“Yo dude, who have you been writing for lately? Haven’t seen you post anything?”
So read the text message that arrived as I walked through yet another misty winter evening in Los Angeles. The plan was to squeeze in a quick workout in an attempt to balance out the dinner I’d be heading to later on. Doing my best to keep the scales level, that’s all I seem to be able to do of late.
I never want to go to the gym, I absolutely cannot stand being in there, but that’s how it should be. Going to the gym should be work, it should suck, but it’s absolutely necessary to stay in balance. If I don’t hesitate, if I just throw my workout gear on and get out the door, I can manage to go to the gym every single day of the week. However, if there’s a momentary lapse in judgement, and I read one more article, reply to one more email, or open one more text message, the chances of me making it are very slim.
If I don’t make it to the gym, I get mad at myself, and that throws me completely out of balance. If I’m mad at myself I can’t get shit done and if I can’t get shit done, then, you guessed it, I’m only going to be more upset.
By now you’re probably wondering what the hell all this has to do with cars or you’re waiting for some amazing bit of wisdom. Sorry to disappoint, but there’s no uplifting message coming and this doesn’t have much to do with cars, other than that they have proven to be a solid temporary distraction for me anytime I’m pissed off.
What this is about is health, both physical and mental. I’ve been so focused on the physical side that I’ve neglected the mental side, and as a direct result, I haven’t been writing.
Sure, I’ve cranked out a couple new car reviews of late, but that’s hardly mental exercise, and that’s why I started writing in the first place. I’ve felt the urge to say “Fuck it! I’m done writing about cars, this business sucks!”, for awhile now, and lately it has been especially strong. Like many of my peers, I find it hard to write passionately about a frivolous enthusiast community when the world is on fire. Who in their right mind cares about how much horsepower a new muscle car makes when our democracy is being dismantled?

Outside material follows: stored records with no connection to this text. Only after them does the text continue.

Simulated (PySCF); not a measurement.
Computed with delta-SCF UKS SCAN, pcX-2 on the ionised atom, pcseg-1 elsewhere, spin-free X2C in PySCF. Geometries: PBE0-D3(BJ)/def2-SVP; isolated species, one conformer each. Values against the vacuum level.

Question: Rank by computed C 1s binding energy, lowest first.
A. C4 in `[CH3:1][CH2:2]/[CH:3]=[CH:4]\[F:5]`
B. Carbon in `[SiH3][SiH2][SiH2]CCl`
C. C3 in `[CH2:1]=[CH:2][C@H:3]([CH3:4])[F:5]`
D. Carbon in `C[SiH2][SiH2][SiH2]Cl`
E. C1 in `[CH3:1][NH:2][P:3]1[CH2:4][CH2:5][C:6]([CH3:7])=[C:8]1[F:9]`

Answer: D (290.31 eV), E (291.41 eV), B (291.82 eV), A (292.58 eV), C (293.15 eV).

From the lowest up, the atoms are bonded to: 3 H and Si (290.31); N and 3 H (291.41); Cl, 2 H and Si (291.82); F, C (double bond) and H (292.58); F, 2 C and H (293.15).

But then last night I got that text message and it sparked something inside me. Thank you to the individual that sent it, you know who you are and I’m sure you’ll read this.
It reminded me that I can write whatever I want, whenever I want and share it here, on my little corner of the internet. I started The Road Less Driven because I just wanted to write about automotive culture and do so on my own terms. Of course I still need to work with established outlets to, you know, make money, but at the end of the day, I’ll always have this space to speak my mind. If I fully utilize it, then I’ll make progress in restoring balance to my life and a life in balance is a life well lived.
Oh shit, did I end up sharing some useful wisdom after all?